Unlike too many of those who in modern time invoke their authority, they had a choice between the two. They preferred the system of free labor, and they determined to organize the government, and so to direct its activity, that that system should surely and certainly prevail. For this purpose, and no other, they based the whole structure of government broadly on the principle that all men are created equal, and therefore free — little dreaming that, within the short period of one hundred years, their descendants would bear to be told by any orator, however popular, that the utterance of that principle was merely a rhetorical rhapsody; or by any judge, however venerated, that it was attended by mental reservations, which rendered it hypocritical and false. By the ordinance of 1787, they dedicated all of the national domain not yet polluted by slavery to free labor immediately, thenceforth and forever; while by the new constitution and laws they invited foreign free labor from all lands under the sun, and interdicted the importation of African slave labor, at all times, in all places, and under all circumstances whatsoever. It is true that they necessarily and wisely modified this policy of freedom, by leaving it to the several states, affected as they were by differing circumstances, to abolish slavery in their own way and at their own pleasure, instead of confiding that duty to congress; and that they secured to the slave states, while yet retaining the system of slavery, a three-fifths representation of slaves in the federal government, until they should find themselves able to relinquish it with safety. But the very nature of these modifications fortifies my position that the fathers knew that the two systems could not endure within the Union, and expected that within a short period slavery would disappear forever. Moreover, in order that these modifications might not altogether defeat their grand design of a republic maintaining universal equality, they provided that two-thirds of the states might amend the constitution.

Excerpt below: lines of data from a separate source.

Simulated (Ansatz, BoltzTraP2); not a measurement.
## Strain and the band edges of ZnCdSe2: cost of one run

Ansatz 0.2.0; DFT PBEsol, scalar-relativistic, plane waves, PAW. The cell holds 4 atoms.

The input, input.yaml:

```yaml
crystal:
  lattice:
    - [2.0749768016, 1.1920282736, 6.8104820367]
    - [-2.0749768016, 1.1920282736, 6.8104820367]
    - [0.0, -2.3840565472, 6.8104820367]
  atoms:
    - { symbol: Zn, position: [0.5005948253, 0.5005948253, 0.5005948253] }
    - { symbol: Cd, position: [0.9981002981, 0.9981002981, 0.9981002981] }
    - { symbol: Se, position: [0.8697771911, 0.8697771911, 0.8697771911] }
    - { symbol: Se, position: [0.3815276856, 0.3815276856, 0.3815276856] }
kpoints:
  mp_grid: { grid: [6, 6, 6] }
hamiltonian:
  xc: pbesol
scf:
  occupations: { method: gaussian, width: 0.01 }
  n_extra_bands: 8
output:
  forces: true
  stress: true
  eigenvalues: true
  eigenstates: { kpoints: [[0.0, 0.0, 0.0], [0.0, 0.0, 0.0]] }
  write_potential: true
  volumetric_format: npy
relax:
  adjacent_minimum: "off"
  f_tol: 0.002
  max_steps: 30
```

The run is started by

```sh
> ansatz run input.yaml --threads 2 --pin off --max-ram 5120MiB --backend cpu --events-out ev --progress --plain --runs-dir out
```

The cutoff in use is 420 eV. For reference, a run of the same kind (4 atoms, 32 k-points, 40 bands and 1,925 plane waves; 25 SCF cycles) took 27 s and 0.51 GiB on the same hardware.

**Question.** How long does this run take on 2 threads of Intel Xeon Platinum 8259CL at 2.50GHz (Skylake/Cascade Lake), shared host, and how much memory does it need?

It remains to say on this point only one word, to guard against misapprehension. If these states are to again become universally slaveholding, I do not pretend to say with what violations of the constitution that end shall be accomplished. On the other hand, while I do confidently believe and hope that my country will yet become a land of universal freedom, I do not expect that it will be made so otherwise than through the action of the several states cooperating with the federal government, and all acting in strict conformity with their respective constitutions.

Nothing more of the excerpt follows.